Conservatives and radicals alike can't see past a restricted idea of the book as mere container of information. McGann explores the ways in which information technology (too puny a phrase to capture the possibilities he has in mind) can preserve and extend the inheritance of the printed word.

Taking inspiration from the visionary texts of Blake and Rossetti, he goes gleefully to work on the most apparently traditional of scholarly resources: the critical edition. A critical cliché has it that a scholarly edition stands in relation to the original as a death mask to a corpse. The edition, swathed in introduction, footnotes and variants, is a kind of scholarly mummy: the deceased work eviscerated and encased in the sarcophagus of commentary. As Wordsworth put it, "we murder to dissect".

But, McGann reminds us, a book is not a tomb. If scholars build ruins, it is because the book has no architectural boundaries. It is instead an archipelago of fragments dispersed across space and time. New technologies allow us to see the wonder of the book as if for the first time: drifting nebulae of meaning; eerie constellations of significance.

McGann knows that this insight is nothing new. It is the guiding principle, for such writers as Mallarmé, Calvino and Perec, of modern literature's rediscovery of rhetorical and graphic trickery as integral to the book, not decorative frippery. But it alters McGann's approach to criticism in astonishing ways. He imagines the job of the critic as the systematic deformation of the work. He chops books into fragments, reads Wallace Stevens backward, removes all the verbs from poems, stages his scholarly dilemmas as Brechtian dramas, and plays elaborate online interpretative games with his colleagues. (Yes, he gets funding for this.)

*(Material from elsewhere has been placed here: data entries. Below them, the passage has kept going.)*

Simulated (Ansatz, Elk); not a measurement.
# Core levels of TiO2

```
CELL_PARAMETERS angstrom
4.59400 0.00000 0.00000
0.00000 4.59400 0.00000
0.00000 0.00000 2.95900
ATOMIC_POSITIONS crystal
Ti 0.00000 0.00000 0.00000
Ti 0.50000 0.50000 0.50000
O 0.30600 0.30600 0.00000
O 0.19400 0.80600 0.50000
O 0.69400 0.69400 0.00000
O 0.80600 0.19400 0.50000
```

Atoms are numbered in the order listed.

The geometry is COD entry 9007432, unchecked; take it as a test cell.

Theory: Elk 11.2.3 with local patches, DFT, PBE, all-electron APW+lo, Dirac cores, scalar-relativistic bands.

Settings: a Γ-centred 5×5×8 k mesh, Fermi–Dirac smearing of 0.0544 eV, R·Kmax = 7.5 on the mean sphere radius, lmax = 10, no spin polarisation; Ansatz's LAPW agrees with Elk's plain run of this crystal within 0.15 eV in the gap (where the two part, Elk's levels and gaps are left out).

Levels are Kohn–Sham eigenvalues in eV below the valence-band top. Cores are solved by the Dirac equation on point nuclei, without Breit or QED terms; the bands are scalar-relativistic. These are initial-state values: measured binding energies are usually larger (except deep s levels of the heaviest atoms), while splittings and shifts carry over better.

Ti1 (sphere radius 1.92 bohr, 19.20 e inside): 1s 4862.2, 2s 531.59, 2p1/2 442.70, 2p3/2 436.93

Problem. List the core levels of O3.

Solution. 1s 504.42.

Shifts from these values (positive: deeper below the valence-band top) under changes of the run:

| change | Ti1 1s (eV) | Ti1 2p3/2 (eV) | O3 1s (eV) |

The closest analogies for this marvellous book are not literary but musical: Brian Eno's playful subversion of the recording process, or a reggae producer's explosion of musical fragments – Gutenberg's "bookspace" remade as 21st-century dubspace. With a technician as smart as McGann at the controls, scholars and readers can be assured that, once again, all sorts of inventions are waiting to happen.